Adaptive Cache

The adaptive cache takes a memory budget, one for RAM and one for VRAM, and a min and max slot exponent, which, used as the exponent of both, gives the slot size in bytes. (2 power n bytes.) Given those, the cache generates one line per slot size between min and max (both included), and then build as many slots for that line as the budget permits. The current implementation does split the memory budget equally for each line.

Each line keeps statistics about its usage pattern, hits & misses, and stores its slots in a linked list, with a pointer to the first or LRU slot, and to the last or Most Recently Used (MRU) slot. Every time a slot is used for rendering, it moves to the end of the linked list, becoming the MRU slot.

From time to time (at user-defined pace) the adaptive cache will collect statistics from all the lines and check whether it needs to adapt. When the cache finds that it must adapt, it finds the line with the most free memory, and removes slots to fill the line with the most memory requirements. The cache does conceptually split and merge slots as required, but in reality it simply deletes the slots and creates new ones with the current implementation. The upcoming one should move some data around to make a contiguous area of a chunk free for the new slot.

I didn't think it was worth implementing a real memory manager at the time, however with the ability of both target APIs to discard a subset of a buffer, the new implementation should be rather close to a real memory manager.

For performance reasons, but somewhat at the expense of safety, the RAM slots are directly filled by the IOModule of the FlExtEngine. Note that the RAM slot may be filled with compressed data, and uncompressed on the fly, making it even more effective since it would store more data.

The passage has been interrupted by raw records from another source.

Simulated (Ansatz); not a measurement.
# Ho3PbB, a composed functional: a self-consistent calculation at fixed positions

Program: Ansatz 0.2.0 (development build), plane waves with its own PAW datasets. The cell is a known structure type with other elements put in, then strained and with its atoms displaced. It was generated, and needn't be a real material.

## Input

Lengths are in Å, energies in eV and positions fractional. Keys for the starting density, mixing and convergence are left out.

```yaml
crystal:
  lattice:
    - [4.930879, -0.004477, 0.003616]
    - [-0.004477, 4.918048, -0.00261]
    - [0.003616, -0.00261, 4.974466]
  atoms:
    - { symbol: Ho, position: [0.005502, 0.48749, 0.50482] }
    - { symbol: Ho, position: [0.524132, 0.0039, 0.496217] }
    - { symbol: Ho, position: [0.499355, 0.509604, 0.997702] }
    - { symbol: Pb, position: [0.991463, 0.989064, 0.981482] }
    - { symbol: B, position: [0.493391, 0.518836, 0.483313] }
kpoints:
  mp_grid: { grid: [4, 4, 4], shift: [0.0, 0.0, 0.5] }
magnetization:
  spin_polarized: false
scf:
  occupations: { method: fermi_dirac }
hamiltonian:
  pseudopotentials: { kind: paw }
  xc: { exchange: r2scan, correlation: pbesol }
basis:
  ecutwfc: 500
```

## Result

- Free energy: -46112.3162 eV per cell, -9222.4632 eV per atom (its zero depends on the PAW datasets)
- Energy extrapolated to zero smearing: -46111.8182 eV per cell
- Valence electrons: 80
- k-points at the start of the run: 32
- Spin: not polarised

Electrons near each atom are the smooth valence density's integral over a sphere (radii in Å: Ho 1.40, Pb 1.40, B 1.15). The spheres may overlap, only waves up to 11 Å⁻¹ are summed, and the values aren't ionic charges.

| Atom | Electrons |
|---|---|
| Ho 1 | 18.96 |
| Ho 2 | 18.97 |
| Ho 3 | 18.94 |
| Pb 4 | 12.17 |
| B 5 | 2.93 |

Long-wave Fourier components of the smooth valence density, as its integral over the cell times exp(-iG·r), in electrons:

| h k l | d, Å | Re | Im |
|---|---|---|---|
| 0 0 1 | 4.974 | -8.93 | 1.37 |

If you think the system is good, the fact is, as-is, it isn't. There's a situation in which the cache will break and lead the engine to running at likely a single digit frame per second, something nobody would like to happen. When a frame needs more slots than what's available, it'll start what is called cache thrashing. All the slots will be used, then the LRU ones will be filled again, and then in the next frame the first slots to be used will be missing (since they have been overwritten by the last items having been rendered in the last frame), and the cache will have to fill them again. That means that the next set of slots will also be overwritten. It's easy to visualise the whole cache will need be filled every frame for a little while.

The solution to that problem is simple: the slots store a date or frameID, which is updated every time it is used. The cache, when it gets the LRU slot because it's been asked one, checks whether the date/frameID of the slot is different from the current date/frameID, if it's not the case, it does switch from LRU to MRU mode. Because the Vertex Buffer might be queued for rendering by the driver, it's likely the content of the buffer will be copied in a temporary location, in which case the memory budget will be exceeded for a little time and performance might degrade, although not to the point of what would happen if the cache was thrashing.

As I said earlier, the cache does manage both RAM and VRAM, RAM being the scene cache, while the VRAM is the frame cache. When a Renderable is to be drawn, the engine binds the required buffers, and for each of them it'll perform the following operations:

  • Check whether the VRAM slot is ready for use
  • If it is, bind it
  • Otherwise, check whether the RAM slot is ready for use
    • If it is, refill the VRAM slot with the RAM slot content
    • Otherwise, request the IOModule to load the required data into a RAM slot, then fill the VRAM slow with the RAM slot content

Using that scheme, only the missing data is loaded and cached into the RAM, for use in the next frame.